Joanna Rowsell was the star performer for Britain’s women at the UCI World Cup as she won gold in both the individual and team pursuit at London’s Olympic Velodrome, writes Oliver Porritt.
Rowsell, 23, was part of the world record-breaking team pursuit threesome before taking an unexpected win on her own against former world champion Alison Shanks from New Zealand.
The young British rider led Shanks throughout and finished just over a second ahead in three minutes, 32:364 seconds to take the crown and put down a marker to the rest of the world.
Rowsell will now focus on the team pursuit as the individual event will not be contested at the Olympics and she saw the latter as one in which she had nothing to lose.
“My confidence was so high after winning the team pursuit and getting the world record so I was really up for this," she said.
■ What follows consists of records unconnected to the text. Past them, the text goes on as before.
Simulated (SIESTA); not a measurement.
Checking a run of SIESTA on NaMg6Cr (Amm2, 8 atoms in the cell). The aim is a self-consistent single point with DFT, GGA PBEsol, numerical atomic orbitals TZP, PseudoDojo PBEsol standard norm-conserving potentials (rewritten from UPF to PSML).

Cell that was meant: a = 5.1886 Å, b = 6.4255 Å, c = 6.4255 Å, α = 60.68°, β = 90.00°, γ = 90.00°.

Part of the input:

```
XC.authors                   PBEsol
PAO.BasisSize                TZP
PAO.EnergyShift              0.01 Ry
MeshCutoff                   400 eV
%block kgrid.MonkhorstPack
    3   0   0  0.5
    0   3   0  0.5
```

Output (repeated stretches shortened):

“I’m really pleased as I’ve done no training at all for this - not even a single pursuit session.
“So I just went out there to enjoy it and I knew I had good form.
“I knew the team was on a winning streak so I wanted to carry that on.
“I knew I could go out as hard as I wanted then hold on to it and hope for the best down the back end and it paid off.
“We were training really, really hard on the track last week in Manchester but we were working towards the Olympics and not this weekend.
“So there’s definitely still a lot more to come.
“We’ve got another big training cycle coming up then we’ll rest a bit before the Worlds and then hopefully move it up a notch.
“I may do the individual pursuit at the World Championships in Melbourne as it’s on the last day of the program but the team pursuit is the priority, so we’ll see.”
Rowsell together with Dani King and Laura Trott also set a new world record of 3.18:148 minutes as they beat rivals Canada who had set the quickest time in qualifying.
In the fastest race in history both teams went under the world record, set minutes earlier by Australia as they won bronze.
Rowsell, a double world champion in the team pursuit, said of their victory: “It’s great to win it and to set the world record as well.
“We knew it was possible, as in training we were riding well above world record pace.
“We calmed down a bit after going out too fast in qualifying. I think we got carried away in our first round with the crowd and the atmosphere.
“It’s really difficult with the atmosphere not to get carried away and to control your emotions."